Exploring One New World: Nonprofit Tech Talk
For the past four years, Sheldon Mains has been the technology services director for the Management Assistance Program (MAP) in Minneapolis/St. Paul, a nonprofit organization providing management consulting and board recruitment services. He describes many people who end up responsible for technology in nonprofits as "accidental techies." They know a just little more about computers than everyone else. "In one instance," Mains says, "the executive director's computer had frozen, and one woman, on her first day at this small nonprofit, was brave enough to turn it off and then turn it back on. She immediately became the organization's tech expert."
As similar anecdotes accumulated, MAP conducted a survey of the local nonprofit tech community to find out the problems and issues these folks were facing. A lack of available tech training and the feeling that no one knew where to turn or go for help permeated the area. "People felt pretty alone in the world," Mains says.
A need was identified, and a learning community was born. "We wanted to make sure people could get their questions answered," Mains says. So Mains and his colleagues created Nonprofit Tech Talk, an e-mail and face-to-face learning community for the Twin Cites. They received some money from the local United Way and donated their time to growing the community. The group, now about 300 strong, communicates online via e-mail, and a smaller sub-group gathers once a month for in-person meetings. Each meeting is focused around a specific topic, usually one that has been a popular discussion online. Experts are often invited to speak and answer questions.

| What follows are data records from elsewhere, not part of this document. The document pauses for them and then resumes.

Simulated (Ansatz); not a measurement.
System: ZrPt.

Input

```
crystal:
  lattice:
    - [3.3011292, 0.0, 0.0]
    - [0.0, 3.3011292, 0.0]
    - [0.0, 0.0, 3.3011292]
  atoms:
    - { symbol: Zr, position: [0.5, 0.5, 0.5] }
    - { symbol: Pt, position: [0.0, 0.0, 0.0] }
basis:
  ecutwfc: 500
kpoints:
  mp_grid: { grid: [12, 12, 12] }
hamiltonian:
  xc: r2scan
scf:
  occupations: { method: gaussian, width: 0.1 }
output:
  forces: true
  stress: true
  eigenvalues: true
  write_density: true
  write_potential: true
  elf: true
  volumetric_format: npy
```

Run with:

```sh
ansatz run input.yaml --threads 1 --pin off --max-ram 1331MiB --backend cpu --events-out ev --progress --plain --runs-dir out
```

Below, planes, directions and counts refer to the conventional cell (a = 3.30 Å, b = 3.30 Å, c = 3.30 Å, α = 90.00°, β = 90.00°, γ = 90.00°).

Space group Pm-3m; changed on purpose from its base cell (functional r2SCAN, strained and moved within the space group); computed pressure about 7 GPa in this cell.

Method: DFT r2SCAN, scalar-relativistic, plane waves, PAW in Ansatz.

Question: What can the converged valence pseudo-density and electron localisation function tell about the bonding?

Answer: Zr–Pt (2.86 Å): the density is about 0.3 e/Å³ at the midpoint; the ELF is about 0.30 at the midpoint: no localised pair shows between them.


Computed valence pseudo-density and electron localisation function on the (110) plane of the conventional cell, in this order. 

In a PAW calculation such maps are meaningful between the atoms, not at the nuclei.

The organizers chose to establish Nonprofit Tech Talk as a hybrid online/on-the-ground community. People get to know each other in person, and that generates online discussion as well as facilitates positive online communication. "The face-to-face sessions help make the online interactions more civil," Mains notes.
But none of it would work without a community organizer, someone to encourage participation, introduce new members to the rules and conventions, and act as both a cheerleader and a cop. It's a job not to be underestimated; at MAP they rotate the organizer responsibility among the staff. "In the beginning, you build a community one e-mail at a time, and that takes a lot of work," Mains says, "The organizer really helps create a feeling of shared community."
For MAP and Nonprofit Tech Talk, this hybrid model works well, and Mains thinks it is more common than most people realize. Many online communities meet face to face at least occasionally, both at formal sessions while attending conferences or informally at the local coffee shop. All these interactions--online, face-to-face, formal, informal--grow the learning community. Mains is partial to the hybrid model because it has worked for him, but he says the form itself is not the most important thing. "Any form can be a success as long as there is an active community organizer. A sense of shared values helps as well. That makes people respect each other and the community in general."
Captain's Log: Conclusion
How a learning community manifests itself, whether via e-mail or on discussion boards, or in a monthly breakfast meeting will depend on the preferences of the group. Hard working organizers make those preferences a reality. At the most basic level however, successful communities like Nonprofit Tech Talk meet a need. "The list keeps growing," Mains says, "people have a place to ask questions and get answers."
Source
Kim, Amy Jo. (2000). Community Building on the Web. Berkeley: Peachpit Press.